10 Characteristics / Features of Joint Stock Company

A company is an artificial person recognized by law, with a distinctive name, a common seal, a common capital comprising transferable shares of fixed value, carrying limited liability, and having a perpetual succession. Some features of the joint-stock company are given below:

Features of a joint-stock company

1. Created by law: A company is created by law. There is no alternative way to form a company without law. It is operated and maintained according to Companies act-1994.

2. Corporate artificial personality: A company is an artificial being invisible, intangible, and existing only in contemplation of law. It can make a legal claim to others in its own name and vice versa.

3. The number of shareholders: In the case of a public limited company, the number of shares of that company restricts the maximum number of shareholders and the minimum number is seven. But in the case of a private limited company, the maximum number of shareholders is fifty and a minimum two.

4. Perpetual succession: The joint-stock company has perpetual existence. A joint-stock company survives, even if all members are willing to shut down the company or if all members die in natural calamities.

5. Own seal: Company has its own common seal which is to be used in preparing documents of the Company.

Features of Joint stock Company
Features of Joint-stock Company

6. Limited liability: The liability of a shareholder is limited to the face value of the shares he holds. He has no further liability if he has paid the full value of the shares that he has subscribed to.

7. Tax payment In the case of a company, there are two systems of tax payment. First, on the basis of profit earned by the company. Second, on the basis of dividend earn by the shareholders.

8. Transferability of shares: A public limited company can enjoy the benefits of the transferability of shares. However, a private limited company cannot do it.

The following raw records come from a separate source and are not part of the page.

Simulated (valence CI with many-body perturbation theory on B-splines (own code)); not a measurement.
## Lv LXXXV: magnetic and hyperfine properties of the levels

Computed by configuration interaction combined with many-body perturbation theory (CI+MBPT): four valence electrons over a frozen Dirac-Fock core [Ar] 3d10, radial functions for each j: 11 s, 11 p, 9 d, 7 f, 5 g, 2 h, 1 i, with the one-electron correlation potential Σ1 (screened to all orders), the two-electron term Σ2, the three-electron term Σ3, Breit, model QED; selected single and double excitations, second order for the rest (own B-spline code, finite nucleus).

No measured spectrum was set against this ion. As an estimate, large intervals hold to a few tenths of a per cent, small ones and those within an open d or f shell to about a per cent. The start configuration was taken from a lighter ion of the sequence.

9. Enough capital: Company has the opportunity to raise more capital than other forms of business because the number of shareholders is huge. And if a company needs money it can sell its shares to the public.

10. Separation of ownership from management and administration: Partners in a firm are not only the owners but they also take part in the management and administration of the business. But this is not possible in a joint-stock company where the number of owners is huge.